Senior Conservative MP Sir Bob Neill will stand down at the next general election to spend more time with his wife who has suffered a stroke.
Sir Bob, 71, who was first elected as Bromley and Chislehurst MP in a by-election in 2006, was a junior minister in the coalition government under David Cameron until September 2012, and chairs the Commons Justice Committee.
His wife Ann-Louise suffered a stroke in 2019, and Sir Bob announced his decision not to stand at the next general election in a letter to the new Bromley and Biggin Hill Conservative Association.
He said: “As you know, Ann-Louise has been fighting bravely to recover from the stroke that she suffered a while ago.
“It is a tough road for her, but we are very positive about it. Even so, I have concluded that it is right for me to spend more time supporting her.
“She has always been there to support me, and I want to do the same for her and our family.”
Sir Bob said in May it will be 50 years since he was first elected as a Conservative councillor, and he has served Bromley for 24 years, first as its London Assembly member, and then MP.
“Please rest assured that I will continue to work as actively as ever for my constituents until this Parliament is dissolved,” Sir Bob said, adding he was confident the Conservatives would win the new Bromley and Biggin Hill seat.
He concluded with a tribute to Prime Minister Rishi Sunak, saying he was “giving the country the honest, diligent and pragmatic leadership that our country deserves and which is in the best traditions of our party”.
Sir Bob had a majority of nearly 11,000 over Labour at the last general election in December 2019, an increased majority of 3.3%.
He was born and educated in Hornchurch in east London, had a career as a barrister specialising in criminal law, was made Conservative Party vice-chairman for local government in 2012, has chaired the justice committee for nine years, was knighted just after the last general election and is an avid fan of West Ham United.
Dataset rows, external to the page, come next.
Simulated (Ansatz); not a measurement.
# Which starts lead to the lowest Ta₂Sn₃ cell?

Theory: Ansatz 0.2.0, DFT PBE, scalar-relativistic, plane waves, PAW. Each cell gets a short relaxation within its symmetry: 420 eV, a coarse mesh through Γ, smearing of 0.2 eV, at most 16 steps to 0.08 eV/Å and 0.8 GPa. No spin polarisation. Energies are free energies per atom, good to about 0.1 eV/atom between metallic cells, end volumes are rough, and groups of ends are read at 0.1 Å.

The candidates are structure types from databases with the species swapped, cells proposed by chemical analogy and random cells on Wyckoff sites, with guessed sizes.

Sir Bob joins a series of MPs who have announced their intention not to contest the next election, which is expected in autumn this year.
On Wednesday, justice minister Mike Freer said he will stand down at the next general election after a series of death threats and an arson attack on his constituency office.
He won his Finchley and Golders Green seat in north London by around 6,600 votes at the last contest in 2019, and has been an MP since 2010.